My daughter can't buy cigarettes because she's 18 and she's not 21. She can't go into a store and buy alcohol, because she's 18 and she's not 21. But my daughter can say, "I don't need rehab," even though she overdoses. So two weeks later my daughter dies."As with so many mainstream newspapers, this misses the point. If one is to ask about the relative ease or difficulty of purchasing a substance, or safety, then ask:
My daughter can't buy cigarettes or alcohol because she is not yet 21, and those products are legal for adults and available through retailers who must be licensed; that the cigarettes and alcohol products that are there for sale in a regulated commerce with at least a guarantee of consistency- e.g. they will not vary significantly enough to surprise the user with a fatal overdose.

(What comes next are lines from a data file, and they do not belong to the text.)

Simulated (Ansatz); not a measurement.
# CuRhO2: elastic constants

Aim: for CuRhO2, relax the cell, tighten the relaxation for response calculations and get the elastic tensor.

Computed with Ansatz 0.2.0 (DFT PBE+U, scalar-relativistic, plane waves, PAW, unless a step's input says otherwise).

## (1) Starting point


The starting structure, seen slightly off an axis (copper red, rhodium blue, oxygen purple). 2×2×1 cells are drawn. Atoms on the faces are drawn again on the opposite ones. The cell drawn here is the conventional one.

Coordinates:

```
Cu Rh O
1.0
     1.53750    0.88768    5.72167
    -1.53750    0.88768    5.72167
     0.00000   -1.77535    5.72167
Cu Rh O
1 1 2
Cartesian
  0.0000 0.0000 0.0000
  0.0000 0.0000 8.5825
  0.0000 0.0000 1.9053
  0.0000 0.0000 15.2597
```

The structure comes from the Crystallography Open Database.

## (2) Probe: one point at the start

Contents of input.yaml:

My daughter can buy heroin because it is sold in an essentially unregulated black market with far higher potency due to the iron law of prohibition which bans opiates from herbal opium to fentanyl, and which as an essentially unregulated market has hghly variable potency significant to surprise the user with a fatal overdose.Imagine such policies applied to Tobacco and alcohol, with the prohibition of the 1920s and its rotgut bath tub concoctions some of which made people blind, or cigarettes replaced with highly concentrated nicotine of variable potency taken intranaseally or injected.
What would we think of an analysis that overlooked all of that in favor of a cry for involuntary "treatment."